“Santana really shimmies on over to some Kubrickian hotel and waits in the dark for Brody to come try to hook for her. He opens the door, all, “Honey, I’m ho—f*ck. Is this the part where you kill me?” Santana smiles sweetly and tells him it’s not her he needs to worry about tonight. The bathroom door opens, and out walks Rachel.
Oh, thank God. You know, I kind of thought Glee had soiled itself in my esteem in an irredeemable way last season when Finn had to dupe Rachel into getting on a train and move to New York. This is a show that built itself on the back of Rachel Berry’s ambition. It’s the thread that has always woven everything together, from the very beginning. It brought Glee (and glee club) together and held Glee (and glee club) together and despite all of the other stuff that found its way into the main narrative, Rachel’s talent and Rachel’s aspirations were the themes all the other themes were built on. So to have her lose herself in a boy so completely that she wouldn’t even follow her lifelong dream of moving to New York unless he coerced her into it? What a gross message. What an awful character assassination. And then to bring her to the city and trap her in another storyline where her whole self is built on the validation of another boy? It makes my breast ache with rage.
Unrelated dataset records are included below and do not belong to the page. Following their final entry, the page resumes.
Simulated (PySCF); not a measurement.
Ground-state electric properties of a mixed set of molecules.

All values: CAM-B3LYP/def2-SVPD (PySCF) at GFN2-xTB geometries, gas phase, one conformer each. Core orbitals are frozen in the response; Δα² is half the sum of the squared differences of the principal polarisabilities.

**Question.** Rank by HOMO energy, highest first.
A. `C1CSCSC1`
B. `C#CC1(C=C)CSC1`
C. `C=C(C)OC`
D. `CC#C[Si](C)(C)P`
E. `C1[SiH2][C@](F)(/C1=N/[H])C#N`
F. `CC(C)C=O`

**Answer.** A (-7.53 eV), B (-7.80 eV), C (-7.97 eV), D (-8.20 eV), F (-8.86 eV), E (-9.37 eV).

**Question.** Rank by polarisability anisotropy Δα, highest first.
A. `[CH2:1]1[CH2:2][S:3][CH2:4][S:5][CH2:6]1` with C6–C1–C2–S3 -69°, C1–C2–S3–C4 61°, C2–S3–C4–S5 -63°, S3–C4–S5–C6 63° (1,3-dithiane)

So it is such a relief to see her finally confronting Brody, both the character who is doing her dirty and the symbolism of the thing that is holding her down. To look that thing right in the eye and say, “I am better than this. I see it now. I am Rachel Motherf*cking Berry” is such a relief. Finally, her character can grow into the woman we were introduced to in the pilot.
Just kidding, you guys. It’s Finn in the bathroom. “Stay away from my future wife,” is what he shouts while beating the shit out of Brody.
Not even Liz Lemon could roll her eyes hard enough to convey the correct emotion about that turn of events.